Extract taken from the introduction to 1978 exhibition catalogue:
`Fragments' refers both to the character of photographs and, literally to the
pictures exhibited, severed in this act from their usual currency (from their
existence in mechanically reproducible form). The collages and montages
exhibited represent 'encounters' with fragments and with the imaginary spaces opened up by pictures. Collage offers the possibility of challenging the hold which pictures exert upon our imagination, perceptions, even our situation (vantage point) in the world.

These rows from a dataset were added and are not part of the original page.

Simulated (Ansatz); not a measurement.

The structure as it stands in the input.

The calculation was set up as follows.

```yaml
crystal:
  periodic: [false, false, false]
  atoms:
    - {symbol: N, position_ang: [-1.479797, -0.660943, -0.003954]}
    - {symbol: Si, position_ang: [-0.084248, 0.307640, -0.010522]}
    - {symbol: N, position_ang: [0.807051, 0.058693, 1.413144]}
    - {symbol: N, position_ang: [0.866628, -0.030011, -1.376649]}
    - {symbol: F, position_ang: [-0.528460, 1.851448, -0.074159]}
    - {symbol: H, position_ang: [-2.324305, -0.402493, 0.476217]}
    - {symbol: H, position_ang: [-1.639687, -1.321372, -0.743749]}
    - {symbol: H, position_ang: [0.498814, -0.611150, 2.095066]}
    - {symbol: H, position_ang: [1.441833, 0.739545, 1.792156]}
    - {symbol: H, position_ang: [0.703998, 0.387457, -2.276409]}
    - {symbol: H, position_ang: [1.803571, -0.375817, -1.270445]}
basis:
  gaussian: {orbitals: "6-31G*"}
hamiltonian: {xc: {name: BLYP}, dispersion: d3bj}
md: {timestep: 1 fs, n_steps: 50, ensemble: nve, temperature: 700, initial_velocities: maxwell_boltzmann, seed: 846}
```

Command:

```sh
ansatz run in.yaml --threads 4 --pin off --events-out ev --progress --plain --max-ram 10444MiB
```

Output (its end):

In focusing on genres of photography which are most explicitly tied to the market and whose usual situation of encounter is characterised by the passing interest attendant to a cash exchange, there is the possibility of penetrating the mysterious realms of popular imagination and of confronting the familiar inhabitants of these realms which we call stereotypes and whose chief pictorial currency in this age is photography (film or still). Here in the unconscious exchanges involved in the passing interest of recognition, we can sometimes glimpse photography giving space to the imagination, giving shape and form to objects of desire, dread, attraction and repulsion. The exhibition consists of such encounters enacted (actively) in the collage process. These are incisions, like the act of exhibition itself — a severing of fragments from the realm in which they cohere in our unconsciousness.
'Fragments' consists of attempts to grasp the ephemeral moments of unconscious 'consumption' tangibly in the collages and montages and consciously in the notes made in their production. These attempt equivalently to describe the subjective response to pictures shielded from awareness in the momentariness of `passing interest.